October 10, 2007
So there has been a lot of discussion recently about the key import dialog in PackageKit recently. We were talking about it on the bus on the way to work this morning, in fact. Here’s my thoughts (and some thoughts I didn’t come up with, but came from the bus discussion):
- Showing the fingerprint in the dialog is only useful if the fingerprint is somewhere else the user knows to look
- You obviously can’t put where to look in the key itself, because the key isn’t trusted until the fingerprint is verified
- Since you can’t put it in the key, discoverability is a hard problem. We pretty much have to hope that the key is in plain view on the website that offers the package / repo.
- “trust” is a bit of a stretch in any case, because often users will google around for software and install whatever they find. It’s really more “verify the software comes from the website that originally pointed to the package / repo file.”
- Only users who really understand the security implications of the dialog are going to verify that the key fingerprints match
- Given that most people who see the dialog aren’t going to verify that the key fingerprints match, the dialog isn’t useful for security (it only solves the identification problem for a small subset of users)

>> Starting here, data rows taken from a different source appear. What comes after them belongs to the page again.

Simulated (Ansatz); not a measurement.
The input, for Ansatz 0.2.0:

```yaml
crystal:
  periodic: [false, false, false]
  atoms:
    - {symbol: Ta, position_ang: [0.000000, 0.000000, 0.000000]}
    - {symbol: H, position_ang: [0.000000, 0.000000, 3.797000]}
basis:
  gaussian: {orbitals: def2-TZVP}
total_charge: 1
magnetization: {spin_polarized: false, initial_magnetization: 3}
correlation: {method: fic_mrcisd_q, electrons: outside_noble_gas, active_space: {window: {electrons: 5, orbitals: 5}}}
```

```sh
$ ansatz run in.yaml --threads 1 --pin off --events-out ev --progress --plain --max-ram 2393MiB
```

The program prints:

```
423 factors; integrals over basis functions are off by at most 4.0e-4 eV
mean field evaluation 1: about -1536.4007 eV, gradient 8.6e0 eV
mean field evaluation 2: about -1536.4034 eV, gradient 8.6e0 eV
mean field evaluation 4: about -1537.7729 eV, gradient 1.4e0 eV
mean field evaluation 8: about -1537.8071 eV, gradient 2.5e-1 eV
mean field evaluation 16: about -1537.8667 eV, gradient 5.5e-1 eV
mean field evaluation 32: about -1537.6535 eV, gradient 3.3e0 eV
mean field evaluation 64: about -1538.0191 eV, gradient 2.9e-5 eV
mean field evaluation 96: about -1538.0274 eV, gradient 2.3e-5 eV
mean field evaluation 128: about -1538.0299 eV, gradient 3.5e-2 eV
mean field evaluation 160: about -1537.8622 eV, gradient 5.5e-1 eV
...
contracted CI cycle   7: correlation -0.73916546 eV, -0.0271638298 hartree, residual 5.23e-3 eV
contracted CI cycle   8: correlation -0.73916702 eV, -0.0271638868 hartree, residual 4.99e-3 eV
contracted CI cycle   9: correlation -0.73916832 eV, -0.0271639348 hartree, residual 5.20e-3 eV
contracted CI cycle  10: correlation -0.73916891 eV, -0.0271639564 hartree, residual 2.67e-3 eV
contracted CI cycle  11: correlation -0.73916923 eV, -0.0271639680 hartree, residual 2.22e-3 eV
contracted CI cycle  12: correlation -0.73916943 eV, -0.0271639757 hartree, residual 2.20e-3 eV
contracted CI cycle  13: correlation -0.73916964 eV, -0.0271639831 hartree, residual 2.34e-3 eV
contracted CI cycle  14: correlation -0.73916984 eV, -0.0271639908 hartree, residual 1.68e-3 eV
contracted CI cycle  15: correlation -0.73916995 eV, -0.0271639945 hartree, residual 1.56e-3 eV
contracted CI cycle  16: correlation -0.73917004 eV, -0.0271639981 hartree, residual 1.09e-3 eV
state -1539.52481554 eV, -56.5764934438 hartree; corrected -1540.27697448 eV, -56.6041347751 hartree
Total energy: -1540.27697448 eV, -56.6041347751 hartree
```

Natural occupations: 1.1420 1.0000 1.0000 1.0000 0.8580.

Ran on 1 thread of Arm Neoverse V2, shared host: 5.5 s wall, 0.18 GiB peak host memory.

- One way to make the dialog more secure would be to treat the fingerprint like a CD key / activation number that the user has to enter instead of something that gets shown to the user. If entering the key was a required step for configuring a system to use a repository, then websites that offer repositories would have to include the fingerprint with the repo in plain view for the repo to be useful, and users couldn’t just click past the dialog without reading it.
- Some might argue that users are accustomed to entering these types of numbers already when installing software. There’s precedent anyway.
- Having to enter long strings of numbers sucks (just as much as having to read long strings of numbers sucks)
- Either way, there’s a very real aesthetic problem with this type of dialog, and it’s not clear there’s an easy way to fix that
- One thing that can help is have the distribution know about a select number of 3rd party repos/keys out of the box, so then the dialog can hide the key fingerprint entirely.
- Figuring out which keys to ship within a distribution is an interesting problem itself, but maybe it should have some parallels to the processes that the distribution uses for adding packages?